It sounds so kind, so gentle, so — well, restful.
Come to me…
all who labor
and are heavy-laden…
[are you identifying with this yet?]
and I will give you rest.
- It is a lullaby sung over a child in warm footie pajamas.
- It is a friend waving to us from across the street, inviting us to come have coffee.
- It is a gold-embossed invitation from the prince to the coronation ball.
Jesus, the lover of our souls, beckons us, and what I’m wondering is why, with an invitation like this – we resist rest.
Rest, menuach, according to the Hebrew, expresses more than just an absence of activity. Its purpose is to celebrate life and joy, to languish in the peace God lavishes, to imagine the days to come when there will be no more tears.

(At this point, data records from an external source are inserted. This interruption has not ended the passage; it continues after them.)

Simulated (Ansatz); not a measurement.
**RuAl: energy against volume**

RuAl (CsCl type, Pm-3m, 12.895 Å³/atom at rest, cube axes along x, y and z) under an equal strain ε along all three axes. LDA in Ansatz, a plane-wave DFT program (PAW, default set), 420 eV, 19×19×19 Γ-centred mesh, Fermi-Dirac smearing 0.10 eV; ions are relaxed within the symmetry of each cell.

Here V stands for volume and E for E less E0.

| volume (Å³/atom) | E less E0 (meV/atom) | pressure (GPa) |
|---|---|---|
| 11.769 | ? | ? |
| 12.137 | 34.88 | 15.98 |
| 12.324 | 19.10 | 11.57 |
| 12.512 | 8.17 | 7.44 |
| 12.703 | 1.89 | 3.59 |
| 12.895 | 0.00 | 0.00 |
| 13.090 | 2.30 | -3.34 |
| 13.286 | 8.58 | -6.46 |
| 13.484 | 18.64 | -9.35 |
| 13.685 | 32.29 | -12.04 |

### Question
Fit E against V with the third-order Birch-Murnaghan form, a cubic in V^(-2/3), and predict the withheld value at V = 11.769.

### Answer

For Christians, it is a rich feast to remember that Christ has loved us and offered the perfect sacrifice that allows us to cease striving and know that all is well. It is a taste of the feast to come, when we will gather around a table in peace with those we’ve loved and hated in life, finally reconciled, finally restored.
So why don’t we rest? So many reasons, but today let’s just consider one:
Rosie-dog dares to risk rest — with frequency:-)!
It’s too risky.
- What if we lie down but can’t go to sleep?
- What if we dress up for the ball and the Prince ignores us?
- What if Jesus was waving to someone else?
He couldn’t have meant me. He couldn’t really mean I can stop laboring.
- I know I need to have better quiet times for God to want to spend time with me.
- If Jesus really knew who I am, he’d never ask me to the ball.
- And if I go for coffee, it will be tense because I’m so disappointed in God right now.
Isn’t it better to just keep moving, stirring the noise, in case there is no song to be heard in the silence of rest?
It’s risky. Really, who has that kind of gumption?
But there’s some good news here. You knew there had to be, right?
Here’s a little interesting tidbit. The word in the Greek literally means to “cause to rest.” Jesus isn’t just offering us rest. He’s making us rest. Because he knows our hearts. He knows we struggle with sin, and fear, and shame, and pride. He knows we don’t think we deserve a break unless we’ve earned it. And he knows we’ll never earn it. That’s why he died. For our sin. So we could rest — from the guilt, the sin, the shame.
Stop. Do you hear him? He’s singing to you.
Come to me. All you who labor. [Do you labor?]
All who are heavy-laden [What burdens, doubts, fears, shame are you carrying?].
I have made it possible for you to rest.
I will bring you to the ball because you can’t bring yourself.
Now for the dare:
Step away from the computer. Go somewhere or stay right where you are. Do you hear the singing? Do you see the couple dancing? Will you go sit with Jesus? It’s terrifying, but it’s true. God delights in you, and Jesus is causing you to rest in that.